Of course, the valleys didn't become the formations of today until the ice melted.

Carbon emissions from volcanoes slowly warmed the Earth's atmosphere, causing glaciers to melt and retreat back toward the still-cold poles. Many of the glaciers only travelled across land, and the resulting dry valleys make up much of the Northern Hemisphere.

In coastal areas like New Zealand, Chile and Norway, however, glaciers were likely to go all the way across the land and into the nearby sea. These are the glacial paths that carved the fjords.

The sea follows

As these glaciers melted, the sea water filled the bottom of the valley left behind. Fjords tend to be deepest further inland.

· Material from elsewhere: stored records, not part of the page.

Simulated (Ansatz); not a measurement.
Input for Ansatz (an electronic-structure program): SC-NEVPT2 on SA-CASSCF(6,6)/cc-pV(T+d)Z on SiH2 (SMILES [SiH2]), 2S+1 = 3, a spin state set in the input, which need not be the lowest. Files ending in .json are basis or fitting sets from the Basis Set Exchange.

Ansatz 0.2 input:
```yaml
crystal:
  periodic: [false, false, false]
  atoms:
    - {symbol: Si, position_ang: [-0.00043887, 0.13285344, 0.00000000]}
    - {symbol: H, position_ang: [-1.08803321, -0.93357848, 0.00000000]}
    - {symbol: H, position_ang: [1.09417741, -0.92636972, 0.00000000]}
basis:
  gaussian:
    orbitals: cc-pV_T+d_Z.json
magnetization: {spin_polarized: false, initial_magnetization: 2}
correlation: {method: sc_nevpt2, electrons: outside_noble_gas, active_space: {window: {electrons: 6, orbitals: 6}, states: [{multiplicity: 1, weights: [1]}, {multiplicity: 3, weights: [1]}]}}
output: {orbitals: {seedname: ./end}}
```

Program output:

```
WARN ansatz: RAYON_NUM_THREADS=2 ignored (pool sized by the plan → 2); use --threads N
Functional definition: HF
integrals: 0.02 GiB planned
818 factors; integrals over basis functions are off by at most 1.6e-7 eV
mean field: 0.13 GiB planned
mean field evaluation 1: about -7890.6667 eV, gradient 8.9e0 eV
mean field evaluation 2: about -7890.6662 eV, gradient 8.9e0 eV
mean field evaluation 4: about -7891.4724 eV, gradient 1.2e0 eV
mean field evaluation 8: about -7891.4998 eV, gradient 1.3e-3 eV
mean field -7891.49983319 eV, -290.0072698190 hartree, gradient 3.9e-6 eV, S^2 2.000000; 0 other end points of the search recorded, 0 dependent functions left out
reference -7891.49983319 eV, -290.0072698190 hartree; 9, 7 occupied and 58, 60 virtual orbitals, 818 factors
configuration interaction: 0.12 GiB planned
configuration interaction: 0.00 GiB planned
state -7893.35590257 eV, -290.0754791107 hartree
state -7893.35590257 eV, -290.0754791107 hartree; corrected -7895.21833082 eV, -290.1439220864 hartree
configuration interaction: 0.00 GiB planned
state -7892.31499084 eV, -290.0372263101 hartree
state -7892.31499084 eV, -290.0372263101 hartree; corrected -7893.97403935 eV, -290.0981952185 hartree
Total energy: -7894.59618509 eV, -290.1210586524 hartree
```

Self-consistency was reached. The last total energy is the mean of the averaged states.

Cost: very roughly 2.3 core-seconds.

There's an easy experiment you can do at home to picture why. Get a cup of flour, and use your finger to make a single line through it. Where your finger started will be deeper than where your finger stopped, because the flour you pushed out of the way settles at the end of your path. The same concept applies to the debris carried by glaciers.

The sea life in fjords is absolutely fascinating. Far down in the cold depths of the fjords are coral reefs. The depth of these reefs makes them much harder to study than their tropical alternatives, so scientists simply don't know as much about them. We do know, however, that fjords hold some of the largest reefs on the planet. The organisms that live at the bottom of these waters are suited to the cold, high pressure and total darkness that defines their environment.